The derailment accident was a perfect object lesson in the value of regulations to protect innocent bystanders. The exact particulars of the safety protocols and how many workers were on that particular train are excuses and quibbles. No one cares. Politically, one simple thing happened: A big corporation fought safety regulations, and then something bad happened in East Palestine.
Democrats tried explaining it, blaming Republicans. See? We are on your side. White House spokesperson Andrew Bates wrote:
Congressional Republicans and former Trump Administration officials owe East Palestine an apology for selling them out to rail industry lobbyists when they dismantled Obama-Biden rail safety protections as well as EPA powers to rapidly contain spills. Congressional Republicans laid the groundwork for the Trump Administration to tear up requirements for more effective train brakes, and last year most House Republicans wanted to defund our ability to protect drinking water.
Worthless words.
Buttigieg tried explaining that the real work was being done by EPA officials from the start. He justified not being there physically.
There's two kinds of people who show up when you have that kind of disaster experience: people who are there because they have a specific job to do and are there to get something done, and people who are there to look good and have their picture taken.
More worthless words. Is that factually true about showboats? No matter. It sounds like an excuse from someone who doesn't want to be bothered.
The optics of this disaster played out exactly as I feared when I wrote three days ago. Eastern Ohio is a White working-class area that gave 40-point margins to Trump. J.D. Vance, the new GOP senator from Ohio, said,
"These are sort of our people. It's a reasonably rural community. It's been affected by industrialization. These are the people who really lost when we lost our manufacturing base to China. And these are the people who are going to be forgotten by the media unless certain voices make sure that their interests are at the forefront."

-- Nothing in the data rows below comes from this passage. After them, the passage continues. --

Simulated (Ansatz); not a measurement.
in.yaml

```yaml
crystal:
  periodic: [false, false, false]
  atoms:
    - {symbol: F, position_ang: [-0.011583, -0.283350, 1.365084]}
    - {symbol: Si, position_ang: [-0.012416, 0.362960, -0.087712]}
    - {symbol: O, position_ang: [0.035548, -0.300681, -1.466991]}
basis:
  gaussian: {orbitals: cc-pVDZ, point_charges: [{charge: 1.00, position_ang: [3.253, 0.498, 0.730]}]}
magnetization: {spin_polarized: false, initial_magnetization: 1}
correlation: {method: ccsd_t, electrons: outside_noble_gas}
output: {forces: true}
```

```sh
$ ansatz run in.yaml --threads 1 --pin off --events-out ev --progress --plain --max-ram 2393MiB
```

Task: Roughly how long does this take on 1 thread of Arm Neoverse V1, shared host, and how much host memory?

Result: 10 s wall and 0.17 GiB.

A Financial Advisor would consider East Palestine to be a "good client" of Team GOP. Team GOP showed up to save that relationship. They held a media event with Donald Trump and the local mayor in East Palestine. Trump donated water bottles. They all criticized Biden for not caring about Ohio. They did not try to explain railroad safety rules. They tried to show that, in adversity, they were standing alongside local people.
A successful Financial Advisor does not get through a rough spot of client disappointment by sending a research report. One calls. One talks. One meets. A successful Financial Advisor attends the funeral of a client if at all possible.
I still have a Financial Advisor's perspective. Republicans opposition to railroad safety regulations make these incidents more likely, not less likely. No matter. The GOP people made a house call. These are our people and we want to be with family at a time of adversity. The Democrats phoned it in. They came with technicians on the ground and written reports arguing they were right all along. Every experience I have over a 30-year career as a Financial Advisor is that the GOP keeps the account.
Maintaining a client in a time of adversity is a matter of shared identity, not policy. Identity trumps policy. Democrats should know that. Democratic pundits scoffed at Trump going off to eat a McDonalds after the event. Democratic pundits shouldn't be sneering. They should be learning. Normal, regular working-class people eat at McDonalds.
These are our people, Vance said, and Republicans showed it.